And with reference to the extensive affidavit submitted by Mr. Tractman, the court must agree with plaintiffs' characterization that in the main the affidavit is "scurrilous in the extreme". Tractman's affidavit is replete with personal attacks on United States and Bolivian governmental officials and others comprising unsubstantiated accusations of perjury, corruption, extortion, solicitation of bribery and common thuggery.

In sum, the court concludes that defendants were required by the express terms of the 1981 and 1982 contracts to return December notes 12 and 21 through 40 to plaintiffs since the United States Government would not issue a transfer license authorizing the sale of the Starfighters to Bolivia, a condition precedent to the 1981 and 1982 contracts. Inasmuch as there was no relationship between the unacceptable letters of guarantee accompanying the September notes and the decision of the United States Government, for policy reasons, not to issue a transfer license, the court finds no genuine or material issue of fact for trial arising out of defendants first and second counterclaims for breach of contract and fraudulent misrepresentation. Further, as previously pointed out, plaintiffs issued and defendants accepted the December notes, thus curing any defect in plaintiffs' compliance with the 1981 contract. In view of the foregoing, it is unnecessary to reach plaintiffs' contention that the counterclaims must be dismissed as a matter of law because Tractman refused to waive his Fifth Amendment privilege and provide discovery necessary to plaintiffs' defense to the counterclaims. For the reasons stated above, the court also finds no merit in, or genuine issue of fact for trial relating to, defendants' affirmative defense that plaintiffs' refused to cooperate in procuring the transfer license.

At oral argument held on September 25, 1984. Judge Ward dismissed defendants' third and fourth counterclaims and defendants' counsel voluntarily withdrew defendants' fifth, sixth and seventh counterclaims (exhibit 6 to plaintiffs' Notice of Motion).

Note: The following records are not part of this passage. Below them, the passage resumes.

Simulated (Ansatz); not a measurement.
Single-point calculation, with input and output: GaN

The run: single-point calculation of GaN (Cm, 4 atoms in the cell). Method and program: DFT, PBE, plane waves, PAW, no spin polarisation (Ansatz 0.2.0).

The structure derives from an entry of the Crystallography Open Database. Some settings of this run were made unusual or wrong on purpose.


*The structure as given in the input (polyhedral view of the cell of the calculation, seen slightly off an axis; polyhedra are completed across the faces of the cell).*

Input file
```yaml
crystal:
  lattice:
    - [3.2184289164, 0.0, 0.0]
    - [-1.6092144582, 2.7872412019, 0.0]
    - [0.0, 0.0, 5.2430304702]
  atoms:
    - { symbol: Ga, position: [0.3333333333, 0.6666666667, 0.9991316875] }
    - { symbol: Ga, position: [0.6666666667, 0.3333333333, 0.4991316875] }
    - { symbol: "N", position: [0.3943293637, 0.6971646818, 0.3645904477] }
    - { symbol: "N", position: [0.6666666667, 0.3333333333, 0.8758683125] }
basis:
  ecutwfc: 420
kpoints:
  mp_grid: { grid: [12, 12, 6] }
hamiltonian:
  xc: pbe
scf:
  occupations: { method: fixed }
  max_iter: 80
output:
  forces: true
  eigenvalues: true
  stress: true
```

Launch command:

As mentioned supra, defendants presently do not have possession of the outstanding promissory notes as they were pledged to an undisclosed third party to secure loans to Mr. Tractman. The court reiterates that until a transfer license was issued, defendants had no right under the 1981 or 1982 contracts to dispose of the notes, and because no transfer license was ever obtained, defendants are required by the contracts to return the notes to plaintiffs. More, plaintiffs are quite correct in their contention that even if plaintiffs had breached the contracts, defendant still would not necessarily be entitled to retain all the outstanding notes, having a face amount of $33.01 million. Indeed, even a "party in breach is entitled to restitution for any benefit that he has conferred by way of part performance * * * in excess of the loss that he has caused by his own breach". Restatement of Contracts (Second) § 374(1).

There is no dispute that the December notes are negotiable promissory notes and bear the guarantee of the Central Bank of Bolivia on their faces. Stipulated fact No. 20, Joint Pre-trial Order.

Turning to the question of damages for defendants' breach of contract and conversion of the outstanding promissory notes in the event that defendants are unable to return the notes, plaintiffs claim that defendants must pay an amount equal to the face value of the notes ($33.01 million) plus accrued interest. "The law is well settled that where one converts a note to his own use the measure of damages is prima facie the face value of the note, and it devolves upon the defendant to show that it was in fact of less value." Allied Building Credits, Inc. v. Grogan Bldrs. Sup. Co., 365 S.W.2d 692 (1963). The same measure of damages is applicable where a plaintiff's cause of action is predicated on breach of contract. Id., 365 S.W.2d at 696.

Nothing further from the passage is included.